How can the larger community support Principia right now?


We are so grateful for the strong support we’ve had from alumni and friends, particularly in the last couple of years. The impact of that support is seen daily. But we also need support from the broader community right now. This is an incredibly exciting time for Principia as we move into our next chapter. Success for Principia is happening in new and different ways from what success looked like in the past because we are in a new and different time. What will that success look like in 2030? I would love for the community to come along with us on this exciting journey. I would love for the community to see so much value in the unique nature of a Principia education that they want to send every child they know to Principia to have this incredibly valuable experience.


It sounds like you’re talking about support as ideas and thoughts about Principia, as well as financial support, correct?
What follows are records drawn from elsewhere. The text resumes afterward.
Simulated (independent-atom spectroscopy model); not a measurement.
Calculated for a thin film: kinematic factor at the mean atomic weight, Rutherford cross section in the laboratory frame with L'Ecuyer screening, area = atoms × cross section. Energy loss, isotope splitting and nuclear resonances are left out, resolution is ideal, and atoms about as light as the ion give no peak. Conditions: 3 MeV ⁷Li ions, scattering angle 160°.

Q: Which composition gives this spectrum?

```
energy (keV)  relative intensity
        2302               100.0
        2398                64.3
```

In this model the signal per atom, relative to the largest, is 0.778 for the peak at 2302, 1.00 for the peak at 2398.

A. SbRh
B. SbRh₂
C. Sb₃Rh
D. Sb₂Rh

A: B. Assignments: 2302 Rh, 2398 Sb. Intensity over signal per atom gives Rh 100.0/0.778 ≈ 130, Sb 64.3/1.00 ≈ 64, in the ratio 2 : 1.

Absolutely. In a talk Mrs. Morgan gave to alumni and graduates in 1935, she outlined four things alums can do to support Principia. The first one she designated is really interesting: “Unselfish expenditure of time and thought to the end that false impressions with regard to The Principia may be corrected and the institution, its purposes and practices, properly understood” (Education at The Principia, p. 178). I think that still stands as the most important way alumni can support Principia right now, because I think there’s a lot of misunderstanding and misinformation out there. I think there are a great number of alumni who, for various reasons, have become disengaged from Principia. I want to invite every single person who attended Principia back into the fold to really see what we’re doing now. We love you, and you’re invaluable to this institution— we want to hear your voice and welcome you to participate and support as part of our history and the richness of our alumni body.

Leading with Love: Meet Head of School Dr. Merry Sorrells

LOVE isn't a line item on Dr. Merry (Pease) Sorrells’s (C’79) resume, but it could be. It’s the quality that stands out most when first meeting Principia’s new Head of School. Her love for Christian Science, her love of Principia, her love for the New Orleans-area communities that she’s served as an educator, and her love of family come through as clear as a blue-sky Gulf of Mexico morning.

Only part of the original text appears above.